Of swimsuits and knitted socks

The difference between weather in eastern and western Canada was never more evident than in my choice of clothing for a weekend outing.  I pulled on long johns and tucked them into my homemade ‘Nan Tucker’ knitted socks, preparing for my first winter’s excursion on a snowmobile to cabin country.  I packed a knapsack with extra-warm clothes, first-aid kit, and a digital camera.

Socks like these are a common sight on the Great Northern Peninsula.
Socks like these are a common sight on the Great Northern Peninsula.

In March 1969, our church youth group chartered a bus to Cultus Lake, British Columbia.  I packed an overnight bag with a swimsuit and towel, transistor radio, hairbrush and a Brownie camera for a weekend at the beach.

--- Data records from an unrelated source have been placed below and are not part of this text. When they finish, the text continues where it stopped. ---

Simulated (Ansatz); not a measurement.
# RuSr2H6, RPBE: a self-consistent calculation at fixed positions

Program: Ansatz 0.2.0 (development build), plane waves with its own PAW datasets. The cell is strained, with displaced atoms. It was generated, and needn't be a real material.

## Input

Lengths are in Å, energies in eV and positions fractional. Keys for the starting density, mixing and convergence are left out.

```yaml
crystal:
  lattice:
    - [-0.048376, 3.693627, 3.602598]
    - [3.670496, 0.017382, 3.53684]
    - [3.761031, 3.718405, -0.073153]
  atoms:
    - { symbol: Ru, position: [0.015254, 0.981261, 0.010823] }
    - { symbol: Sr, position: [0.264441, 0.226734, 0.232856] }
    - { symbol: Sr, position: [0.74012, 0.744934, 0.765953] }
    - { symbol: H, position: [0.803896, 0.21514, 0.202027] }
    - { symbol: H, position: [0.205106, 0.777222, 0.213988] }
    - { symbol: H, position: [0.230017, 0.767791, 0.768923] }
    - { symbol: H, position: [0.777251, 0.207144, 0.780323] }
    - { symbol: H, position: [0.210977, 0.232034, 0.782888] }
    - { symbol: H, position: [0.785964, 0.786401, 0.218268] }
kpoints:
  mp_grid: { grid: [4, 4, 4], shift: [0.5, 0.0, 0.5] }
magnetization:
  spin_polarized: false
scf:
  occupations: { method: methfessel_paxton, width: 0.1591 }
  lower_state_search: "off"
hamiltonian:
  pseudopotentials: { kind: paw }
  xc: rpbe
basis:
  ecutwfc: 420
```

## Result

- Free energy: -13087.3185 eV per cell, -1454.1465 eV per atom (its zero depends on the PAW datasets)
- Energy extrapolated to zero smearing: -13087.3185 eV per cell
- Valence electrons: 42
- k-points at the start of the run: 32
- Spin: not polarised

The trip took us an hour east of Vancouver towards Chilliwack.  Along the Trans Canada highway we passed dairy farms with cattle standing along the fence-lines swishing their tails and chewing their cuds.  Raspberry and strawberry farms with their gridline-pattern rows ran as far as the eye could see, holding out the promise of a harvest of fresh fruit.  Mennonite farmers waved as they stood in the middle of fields of glorious yellow daffodils.  Gradually the farmland gave way to fir-covered hills, and then the hills slid into the background and the mountains reared up, standing shoulder-to-shoulder as we followed the highway to our destination.

At the lake, sun gleamed off the water as we scrambled off the bus and changed into swimsuits.  The soft spring air and the clear, cold water were thrilling.  We picnicked by the campfire and sang songs and imagined the legendary ‘Bigfoot’ coming down from the mountains to the campsite.  Cabins, framed by a brilliant riot of daffodils and tulips, stood back from the beach, while playgrounds on lush green lawns were alive with the shouts of children.

Cultus Lake was no stranger to visitors, and fishermen came from afar to fish for Rainbow Trout and Sockeye Salmon.  The Cultus Lake sockeye salmon is an anadromous fish—that is, a fish that lives part of its life in fresh water before migrating to the sea.  That day, I watched fisherman casting their lines, waiting for fish to bite.  I listened to their laughter floating across the water as they traded fish tales.

*****

Now, forty years later, the Newfoundland landscape lay concealed beneath a heavy blanket of snow as a shower of snowflakes fell like eider-duck feathers from the sky.  I followed Route 430 west and found the rendezvous site on the side of the road.  Within minutes I was pulling a heavy helmet over my head and hoisted myself onto the back of a snowmobile, hanging on for dear life and bouncing over the barrens; amazed that there were traffic signs on the trails in the middle of the wilderness.

At Stock Pond, we pulled up to ‘Da Tilt’, a cabin owned by Carl and Millicent Tucker, in the center of a magical wood of moss-hung trees and snow-laden branches.   As he got off the snowmobile, Carl asserted, “I think it’s time for tea!”  Millicent greeted us at the door and, as we took off helmets, mittens, scarves, caps, coats and boots, put a kettle on the cast-iron stove to boil.  In the kitchen, we drank scalding tea and nibbled on buttered buns, watching a grey jay tilt his head and peer through the window, begging for morsels of bread.

After tea, Millicent brought forth a platter of fisherman’s brewis and, while we ate, Carl told stories of fish and fishermen, dog teams, seals on ice, and life on the Northern Peninsula when he was a young man.

After lunch we piled onto snowmobiles and headed to Pistolet Bay to go smelting.  Alyssa, Carl and Millicent’s granddaughter, and Len, lowered their hooks into the icy water.  Alyssa pulled up smelt after smelt, while Len only managed one rock cod, which came up with jaws flapping.  “You can’t have that one, Len,” advised Carl, pulling out the hook and forcing the foot-long cod back down through the ice.  A group of snowmobilers dropped by and one feller in a space-age helmet, noticing Len’s lack of success, insisted on showing Len the way it’s done by hauling in three smelts in the space of a minute.

Back at the cabin, we warmed our toes by the wood stove as other cabin-dwellers and snowmobilers dropped by to visit.

Looking back, I’d say that whether we pack an overnight bag with swimsuit and towel, or long johns and worsted socks, there is something in all of us that yearns to get back to the land; back to simpler ways.